This utility imitates the "night mode" feature of f.lux, which changes the color of your screen, basically turning white into black and everything else into shades of red. This makes reading on a computer screen late at night much more enjoyable in my experience.
This is very simple code which reuses the hard work of the Redshift project as well as Zoltan Padrah's xrandr-invert-colors. Praise to them.
You need the XRandR development file and a C compiler. Typing make install
will copy the binary to $(HOME)/bin/xrandr-nightmode by default.

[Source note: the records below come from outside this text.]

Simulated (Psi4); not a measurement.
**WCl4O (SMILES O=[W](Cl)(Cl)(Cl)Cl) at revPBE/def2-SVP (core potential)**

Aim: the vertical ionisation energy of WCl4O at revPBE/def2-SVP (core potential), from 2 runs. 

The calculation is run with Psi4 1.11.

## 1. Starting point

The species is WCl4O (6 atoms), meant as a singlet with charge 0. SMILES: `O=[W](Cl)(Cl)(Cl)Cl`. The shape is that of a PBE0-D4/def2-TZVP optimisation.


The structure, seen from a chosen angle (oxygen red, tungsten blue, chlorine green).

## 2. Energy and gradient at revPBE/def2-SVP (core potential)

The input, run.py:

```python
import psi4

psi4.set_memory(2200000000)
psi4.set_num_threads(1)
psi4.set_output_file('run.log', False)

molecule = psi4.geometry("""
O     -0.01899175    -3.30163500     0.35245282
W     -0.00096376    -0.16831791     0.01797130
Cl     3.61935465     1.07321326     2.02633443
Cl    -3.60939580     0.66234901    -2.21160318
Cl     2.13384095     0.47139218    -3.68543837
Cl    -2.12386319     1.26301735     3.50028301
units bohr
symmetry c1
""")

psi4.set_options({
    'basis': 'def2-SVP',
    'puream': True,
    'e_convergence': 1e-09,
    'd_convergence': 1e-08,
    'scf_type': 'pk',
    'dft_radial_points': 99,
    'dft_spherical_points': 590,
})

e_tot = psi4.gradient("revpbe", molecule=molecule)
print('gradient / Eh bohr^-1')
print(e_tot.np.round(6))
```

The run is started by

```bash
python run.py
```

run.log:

When started, xrandr-nightmode will silently fork and run in the background by default. To turn night mode on or off, send it a USR1 signal. The daemon restores the screen to its original colors on exit.
$ xrandr-nightmode
$ killall -USR1 xrandr-nightmode # night mode turns on
$ killall -USR1 xrandr-nightmode # night mode turns off
...
$ killall xrandr-nightmode # terminates the daemon, turning night mode off if needed
Many window managers can be set up to send the signal on a key press. For instance, when using i3, addding the following line to your configuration file makes the XF86LaunchA multimedia key responsible for enabling/disabling night mode.
bindsym XF86 exec killall -USR1 xrandr-nightmode
To keep xrandr-nightmode in the foreground, run it with -f
. To turn night mode
on by default, run it with -n
.
xrandr-nightmode is licensed under the GNU General Public License v3.